But improving employee financial literacy and wellbeing is not just about teaching staff how to budget better, or save more. It is a more complicated task that needs multi-faceted action if effective, long-lasting results are to be reaped. Here are some of the things companies can do to tackle poor employee financial literacy and help develop a productive and secure workforce.
The employee perspective
According to Willis Towers Watson’s 2017 Global Benefits Attitudes Survey on Financial Wellbeing in the United Arab Emirates (UAE), overall employee financial wellbeing has fallen since 2015. In fact, 64% of UAE employees now say that money concerns have become a more important issue for them over the last two to three years. The survey’s findings also reveal that over one third of UAE employees have no savings, and that the level of worry about financial security in the UAE is markedly higher than in other (both developed and developing) countries. Specifically, 59% of UAE employees say they worry about their future financial status, compared with 52% and 45% of employees in developed and developing countries, respectively.

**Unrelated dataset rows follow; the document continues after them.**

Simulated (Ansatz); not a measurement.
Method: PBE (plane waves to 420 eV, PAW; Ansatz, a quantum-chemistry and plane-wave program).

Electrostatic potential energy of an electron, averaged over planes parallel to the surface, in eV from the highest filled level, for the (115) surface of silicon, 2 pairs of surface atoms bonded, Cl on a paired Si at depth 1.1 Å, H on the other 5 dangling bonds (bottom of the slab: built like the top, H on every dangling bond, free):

The employer’s perspective
Yet despite this high prevalence of money worries among employees, only 38% of UAE employers say they plan to actively encourage staff to better manage their finances. The other 62% would do well to reconsider, because recent research by the UK’s Chartered Institute of Personnel and Development (CIPD) has shown that financial wellbeing affects the overall performance of the businesses that people are working for, as well as on a personal level. Specifically, the CIPD found that one in four UK workers say that money worries affect how well they do their job, and one in 10 say they struggle to concentrate and make decisions at work when faced with money worries. Furthermore, Willis Towers Watson’s 2017 UAE survey shows that 23% of employees in the Emirates have short and long-term financial worries. More than two-thirds of these individuals say that money concerns keep them from performing their best at work and more than half would move to a job elsewhere if they could. Having underperforming, disengaged staff like this is problematic for employers. Not only do they negatively impact workplace morale and overall business productivity, but their lack of engagement increases the risk of them departing suddenly, resulting in unexpected recruitment and training costs. So, employers who want a happy, productive workforce –and an optimally performing business– need to prioritize the financial education and support given to their employees. But this can’t be done unless employers have a good understanding of how their employees make financial decisions and what their key financial priorities are.
The different financial employee types
So far as financial decision-making is concerned, according to analysis published in the Willis Towers Watson survey mentioned earlier, there are four types of employee:
- Budgeters – those who follow a strict budget and don’t generally overspend.
- Actives – those who monitor their financial situation but don’t budget or overspend.
- Reactives – those who don’t actively monitor their financial situation or overspend, but instead spend in response to their current situation.
- Spenders – those who don’t monitor their financial situation and often overspend.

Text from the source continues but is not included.